Functional Fractals — Mandelbrot Set in F#

I’ve been a functional programming enthusiast for a while now and have been looking for something cool to write using a functional language. I also have a soft spot for fractals, particularly the Mandelbrot set, which most people should recognise. The Wikipedia article has some particularly beautiful images which I’ve often used as desktop backgrounds. I have two problems with the Wikipedia images though:

  1. They are not wide enough to use as a dual-monitor background.
  2. Though they are continously shaded, some colour banding is visible on subtle gradients.

I’ve toyed with rendering the Mandelbrot set before in Python, but this time I thought I’d write a more serious renderer in F#, capable of rendering beautiful images like those on Wikipedia. This way I can produce desktop backgrounds sized to my liking and learn more about F# in the process. As for the banding, a bit of Floyd-Steinberg dithering should take care of that.

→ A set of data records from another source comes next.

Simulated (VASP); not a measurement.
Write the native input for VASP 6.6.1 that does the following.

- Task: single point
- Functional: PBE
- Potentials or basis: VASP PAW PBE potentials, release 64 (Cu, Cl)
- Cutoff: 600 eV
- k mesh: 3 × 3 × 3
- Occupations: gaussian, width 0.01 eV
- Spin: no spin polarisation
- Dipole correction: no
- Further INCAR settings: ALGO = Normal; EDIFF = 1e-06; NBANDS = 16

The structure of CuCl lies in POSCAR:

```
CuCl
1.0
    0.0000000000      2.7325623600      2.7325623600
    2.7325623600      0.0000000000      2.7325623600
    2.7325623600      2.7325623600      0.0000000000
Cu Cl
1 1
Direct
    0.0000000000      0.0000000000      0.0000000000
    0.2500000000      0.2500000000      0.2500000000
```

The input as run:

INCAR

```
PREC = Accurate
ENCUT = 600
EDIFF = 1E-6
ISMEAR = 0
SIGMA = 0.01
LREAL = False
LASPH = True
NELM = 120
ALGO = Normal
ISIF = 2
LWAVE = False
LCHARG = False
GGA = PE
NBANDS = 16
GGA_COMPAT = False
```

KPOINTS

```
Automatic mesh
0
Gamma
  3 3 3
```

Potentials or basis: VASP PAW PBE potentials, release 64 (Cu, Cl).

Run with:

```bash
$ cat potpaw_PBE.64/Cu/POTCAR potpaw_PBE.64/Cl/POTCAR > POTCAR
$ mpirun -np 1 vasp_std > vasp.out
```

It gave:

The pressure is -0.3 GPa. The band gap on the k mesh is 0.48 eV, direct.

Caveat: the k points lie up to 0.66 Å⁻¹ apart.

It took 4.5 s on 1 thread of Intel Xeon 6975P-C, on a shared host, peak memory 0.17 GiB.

The finished program, FMandel, is available on Github.

The Pictures

This would be a pretty boring blog post if I didn’t at least share some pretty fractal pictures. So, without further ado, here are a few cool renders made using my FMandel. They all have a resolution of 3200x1200, making them suitable for use as dual monitor backgrounds (if you happen to have two 1600x1200 monitors).

That’s all for now. Of course, if you want more, you can grab the binary from Github and render your own masterpieces!

Implementation Experience

F# is a pretty cool language. For the most part I was able to write the renderer in a completely functional style, breaking the components down into small modular functions that can be composed to achieve the desired behaviour. As expected, pattern matching and destructuring (of tuples) were pretty convenient features and the usual higher-order functional concepts made the code quite concise.

I did cheat when it came to Floyd-Steinberg and wrote an implementation that mutates its input array. It seemed like it would take some thought to write a non-mutating version of this algorithm while keeping it efficient. Tracking the quantization error only needs a fixed amount of space depending on the width of the image, so I think it would be plausable to write a stream-based version that operates on an infinite sequence of pixels. My first pass implementation worked fine, though, so I left this as a future exercise.

This kind of program fits easily into a functional programming model, since the program largely just takes some input and transforms it into a corresponding output. This made things quite easy for me, but it has left me wondering how well F# would do when writing an application with more internal state, such as an interactive GUI.

Since rendering just involves shading each pixel, my code looks very similar to a GPU pipeline. It would probably run a lot faster at higher depths as a CUDA or OpenCL program, leveraging the massive parallelism afforded by modern graphics chips. Interestingly, there seems to be a few options for GPU programming with F#. I haven’t had a chance to experiment with any yet. Looks pretty cool though!

Precision

I used the standard double-precision float data-type when working with the set. This worked pretty well and allowed me to zoom in quite deeply without any obvious precision errors. I started seeing obvious problems at around 10-14, which is just about at the edge of the range for doubles. Any further and I would have to start looking at alternative data-types that could support more precision, such as the in-built decimal or a 3rd party BigRational type.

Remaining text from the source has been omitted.